This text is used for the Lectionary Year C on May 29, 2016.
Jesus has just concluded his Sermon on the Plain. Whereas Matthew’s Jesus has preached a Sermon on the Mount, emphasizing Jesus’ authority from on high, Luke characteristically has Jesus preaching from a “level place,” among the people. Luke’s Jesus will show his authority by what he does in history working from below, so to speak.

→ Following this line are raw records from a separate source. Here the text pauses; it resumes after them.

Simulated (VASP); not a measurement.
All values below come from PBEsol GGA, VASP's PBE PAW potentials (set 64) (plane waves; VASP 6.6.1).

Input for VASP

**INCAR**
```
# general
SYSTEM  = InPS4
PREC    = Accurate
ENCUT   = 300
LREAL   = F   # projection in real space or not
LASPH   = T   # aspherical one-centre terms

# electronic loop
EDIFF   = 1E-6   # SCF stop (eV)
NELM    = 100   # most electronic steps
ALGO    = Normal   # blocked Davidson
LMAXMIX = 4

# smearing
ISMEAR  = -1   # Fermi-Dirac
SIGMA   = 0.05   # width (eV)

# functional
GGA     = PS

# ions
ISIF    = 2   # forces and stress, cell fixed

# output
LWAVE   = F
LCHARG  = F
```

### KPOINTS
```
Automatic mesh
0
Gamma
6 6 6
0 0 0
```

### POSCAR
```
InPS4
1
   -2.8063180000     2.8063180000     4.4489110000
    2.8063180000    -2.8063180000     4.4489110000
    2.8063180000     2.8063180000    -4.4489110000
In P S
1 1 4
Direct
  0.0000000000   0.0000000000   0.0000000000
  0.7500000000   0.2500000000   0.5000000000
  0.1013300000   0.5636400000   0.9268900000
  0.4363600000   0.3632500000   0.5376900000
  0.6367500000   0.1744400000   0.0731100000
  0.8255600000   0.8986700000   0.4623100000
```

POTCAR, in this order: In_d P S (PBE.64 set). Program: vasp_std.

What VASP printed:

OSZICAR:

Now we see that authority operating in a healing story in nearby Capernaum. This town is ground zero of Jesus’ Galilean ministry, the home of Simon Peter and a crossroads of trade on the north shore of the Sea of Galilee. Jesus is met by a delegation of Jewish town elders who intercede on behalf a Roman military leader. This man is a centurion, likely working under Herod Antipas and commanding troops responsible for tax collecting and keeping order. We are also told that he is a worthy man. He has had unusually good relations with the local Jews and generously paid for the building of their synagogue. This establishes his credentials with the Jewish leaders.
They report to Jesus about the centurion’s beloved slave, whom he esteems highly. The slave is sick, although we are not told about the nature of his infirmity. In a related account, Matthew reports from a common source that he is paralyzed. The slave is close to death.
The Jews consider this man worthy, partly because of his generosity toward them, partly because of his own character. Jesus went with them toward the man’s house, which would have been unclean by definition, since he was a Gentile. Jesus does not put holiness before compassion. But before he can reach the house, another delegation meets him and declares that the centurion does not consider himself worthy of Jesus coming to his house. This dichotomy between the Jews’ estimation of his worthiness and the centurion’s self-estimate of his unworthiness further amplifies the worthiness of the man. Humility is a mark of worthiness in Luke’s world.
The centurion believes that Jesus has authority by virtue of who he is under God. All Jesus needs to do is to speak the word and the slave will be healed. The man reports through his friends that he understands authority, not because of his superior position, but because he himself is one who operates under authority. He has the human power to speak and command that things be done, and he considers Jesus to possess that kind of authority under the God of Israel, whom he reveres.
We may assume that the centurion is a God-fearer—a Gentile, like the centurion Luke will tell us about in Acts 10 who reveres the God of Israel without becoming a Jewish proselyte. Jesus praises the man’s faith as being greater than what he has seen in Israel. This is not a judgment on the faith of fellow Jews; it simply lays the groundwork for Jesus’ universal mission that is a major theme of Luke’s gospel and his sequel, The Acts of the Apostles.
We are not told whether Jesus spoke any particular word, but by the time the centurion’s friends return to the man’s house they find that the slave has been healed.
The sermon may explore the movement between Jesus’ teaching ministry and healing work. Jesus is not merely a teacher whose wisdom is from God; he possesses the power of God to give life. Salvation is deliverance from all that would keep the world from experiencing the fullness of God’s created intention. It is the anticipated wholeness of the peaceable kingdom that Jesus as the messiah brings. Individual acts of healing anticipate the final restoration of all things in Christ.
But the attention given in the story to the faith of the Gentile outsider also anticipates the inclusion of the Gentiles among the people of Israel. Faith, not the observance of the Law of Moses, is the touchstone of inclusion for the people of God. The church’s mission is not confined to the preservation of the community that already believes. It includes the recognition that God is always seeking to save the lost, whoever they may be. And while the faith of the centurion may not be more in this account than the confidence of Jesus’ power to heal, it prepares us to see that faith is a gift of God that may be found anywhere and everywhere. Incomplete faith in the power of Jesus may lead to a more complete confession of Christ that comes about through intimate and constructive engagement with those who have otherwise been considered outsiders. In this story, both the Jewish elders and Jesus see in the centurion one in whom the work of God may be made manifest. The church may learn that the mission of God is God’s work first and last, and that we are participants in it.